Introduction

Cloud computing refers to the utilization of shared, elastic resources and processing power accessed via the Internet. In some ways, it hails the reversion to the golden age of time-sharing but with significant improvements to the distribution philosophies underlying the delivery infrastructure. So, analogously, we now have the shared wonders of Hyde Park, where everyone and anyone can chill on the bench, throw some Frisbee, instead of having to financially pool money to buy a private park to shoot rabbits.

 

What is a cloud?

Developers today can avoid scalability and availability worries in case their site turns into the next big thing by developing upon the cloud. Traditionally, a typical web application stack will look like that on the left below:

image1

Cloud-based development involves in some sense, the outsourcing, of various parts of the application out of the server and into the cloud. So instead of storing images, videos and other objects in the file system, they are stored on the cloud. Instead of using a local database, a cloud-based database is used instead. Batch-processing and other functionalities are also performed on the cloud. In other words, developers using the cloud will move most or all of the components of a web application into the cloud. The most significant benefit of course is that the cloud´s capacity is theoretically limitless as compared to that of some local servers, saving the need to frantically add hardware or worry at all if traffic explodes.
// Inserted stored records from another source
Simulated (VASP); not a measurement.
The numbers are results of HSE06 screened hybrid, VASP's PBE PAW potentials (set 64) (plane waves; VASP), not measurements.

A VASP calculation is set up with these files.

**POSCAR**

Underlying the immense expanse of the Amazon cloud is possibly a complex level of virtualised, clustered computers. The good thing is, in most cases, developers do not have to care about it at all. To most developers, the cloud is the always-on entity where their web application lives, and where well-defined web services are provided so that they can control the web application and interact with the cloud.

 

The Amazon Cloud

It has never been cheaper, faster and easier to setup a scalable, on-demand, geographically optimised web application environment. Amazon’s cloud is one of the forerunners that has made these advantages possible.

Among Amazon’s cloud-related offerings are EC2, S3 and CloudFront. EC2 (Elastic Compute Cloud) allows developers to start instances of servers (called Amazon Machine Images) and control them via a web-service interface. S3 provides storage on the cloud. Geographically optimised distribution of S3 objects is easily achieved via CloudFront.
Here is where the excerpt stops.